Because everyone loves labels…
As you all know (I’m assuming; I know it, so everyone else must as well, I’m pretty sure that’s how that works), I was telephoning my best mate this past Saturday—because she’s too pig-headed to switch to Verizon like any sane person would in this situation—and we had a very fortuitous conversation. At first it was just the usual, talking about baking blenders and refrigerators from scratch (although she allowed me the use of buttons and leftover string as well) and how crazy-amazing infinity is (answer: it is crazy freaking amazing and that’s a fact). But then she told me that her sister and I are basically soul-mates. My word was “analogous” but I’m a nerd, obviously, so whatever. Anyway. This sister was born when her mom was 24. And so was I! Well, when my mom was 24, not when hers was. Otherwise we’d be the same age, which we aren’t, at least not last time I checked. Maybe I should look again though, just to be sure. (Also, point of interest, my girl’s sister has the same mom as my girl! Weird, right?) Anyway, so now that I know that, employing the infamous colon-analogy device with respect to respective ages at birth (both myself and this other person being zero days of age at the time of delivery), this is what I get: (and that colon doesn’t count so just ignore it if it’s confusing to the analogy) Big Sister : her mom :: I : my mom. Yes. I think I need to find this kid-adult-person and become best friends with her. I mean duh, look at all we have in common!
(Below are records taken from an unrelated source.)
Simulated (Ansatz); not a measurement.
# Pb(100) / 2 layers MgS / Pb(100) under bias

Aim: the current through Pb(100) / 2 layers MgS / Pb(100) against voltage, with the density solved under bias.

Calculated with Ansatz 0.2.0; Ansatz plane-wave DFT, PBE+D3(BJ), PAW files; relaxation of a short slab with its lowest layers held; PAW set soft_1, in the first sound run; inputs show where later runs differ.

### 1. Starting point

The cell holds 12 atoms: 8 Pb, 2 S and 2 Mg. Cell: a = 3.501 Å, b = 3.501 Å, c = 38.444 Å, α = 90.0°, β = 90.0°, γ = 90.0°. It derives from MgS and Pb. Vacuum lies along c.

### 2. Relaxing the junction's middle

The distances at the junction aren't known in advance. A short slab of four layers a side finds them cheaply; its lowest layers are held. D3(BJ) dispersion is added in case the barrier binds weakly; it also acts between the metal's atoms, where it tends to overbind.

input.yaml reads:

Once upon a time there was a brave (and exceedingly modest) knight called Bailey. Bailey had this sweet job wherein everyone joined forces to slay unsuspecting offenders, leaving nothing but pulp. Naturally, this unification in purpose laid the foundation for some pretty solid friendships; like if this were X-Men we would be the Brotherhood. Or that other group that is the opposite of them. Hm. What are those people called…? Or if we were so privileged to be in the best realm of existence ever we’d be part of the Alliance, or on Mal’s crew. Or if we were superheroes we’d all together be Mr. Incredible (because he works alone…or maybe that isn’t actually the best analogy to use…). Anyway. Bailey was particularly friends with this one friend-in-arms, whose name we shall call Brutus. After that dog-fury. Or after Julius Ceasar’s mate. Or maybe it’s not symbolic of anything; the world may never know. Even though Brutus is a girl, but whatever; I do what I want. So Bailey and Brutus were buds and hung out some outside of pulverizing things, and then one day Bailey was simultaneously both forcibly promoted and banished. But it didn’t make a difference, except that somewhere also around that time a spy-informer leaked speculative intelligence against Bailey to Brutus, which didn’t matter at the time because Brutus is awesome and didn’t hold it against Bailey, but later it came back to bite like the dickens. So moving one. Bailey and Brutus don’t dwell in the same plane of existence for the time being, so they don’t see each other. Bailey keeps trying to keep in touch but Brutus refuses to acknowledge Bailey’s existence. Bailey understands that Brutus has her reasons and isn’t trying to be mean, but Bailey still isn’t a fan of the silent treatment. Not that Bailey has feelings anyway, but if she did she’d have them about this.
Bonus funny quote, courtesy of aforementioned beautiful girl:
In the context of me reminding her not to speculate about my brother because people who are not gay tend to not appreciate being thought gay, she said: “Weird. That’s like saying ugly people don’t like being thought beautiful. Learn to take a compliment, people!”